At 5:56 PM , Blogger josh williams said...

Cappy: Man O Man you two where seperated at birth! You need to visit Tractor Supply and buy yourself a bucket of udder budder/bag balm cause with this new make over you are going to suffer some chaffing from the ladies attention! I am so happy for you! JW

 
At 8:35 PM , Blogger ing said...

Josh, this is your fault. Your ass, young man, is grass. Momma's got a bag of fertilizer, so bend on over and get green.

If you do not put Beck's head back on his lithe little body you're going to regret this, buddy.

P.s.: click here for some major hunkitude from the real head-body connection.

 
At 2:55 AM , Blogger josh williams said...

ing: I never knew you hated Cappy so much, poor fella out there drifting around, Beck gave his head freely.
His head is floating around and he said he liked the sensation, said he is going to drift out west and see if there are any hip chicks who would love him for who he is, thinks he will find a donor in due time, he really seemed happy ing, and isnt that what its all about?
Its a new beginning for Beck and Cappy and I promise you good will come from the transaction. JW

 
At 7:23 AM , Blogger Bloodgood said...

I just watch an X-files the other day about El Chupacabra. Man did they get it all wrong.

 
At 4:25 PM , Blogger josh williams said...

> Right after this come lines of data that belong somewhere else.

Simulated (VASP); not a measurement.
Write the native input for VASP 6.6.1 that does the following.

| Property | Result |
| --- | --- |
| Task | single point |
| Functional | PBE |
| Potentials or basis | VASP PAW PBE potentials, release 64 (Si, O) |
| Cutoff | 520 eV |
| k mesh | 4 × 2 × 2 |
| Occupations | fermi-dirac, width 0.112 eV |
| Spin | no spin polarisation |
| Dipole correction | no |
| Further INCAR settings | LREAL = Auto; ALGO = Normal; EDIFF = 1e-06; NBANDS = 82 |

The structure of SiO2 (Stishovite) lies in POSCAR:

Cappy: Damn you were meant for Becks body. Speaking of Beck he gave me a jingle and said he was drifting around and dropped in on Jane and she shaved his head and said she had plans and then asked him how long he could hold his breath?

Blood: Love the new scoot, gotta get me one of those. Ye the X-files are not a good reference for fact. Cool bike! Ride on ! JW

 
At 4:35 PM , Blogger josh williams said...

Cappy: Praise be with ya! Your storm head gear can mask a shaved greased head quite well, none will be the wiser.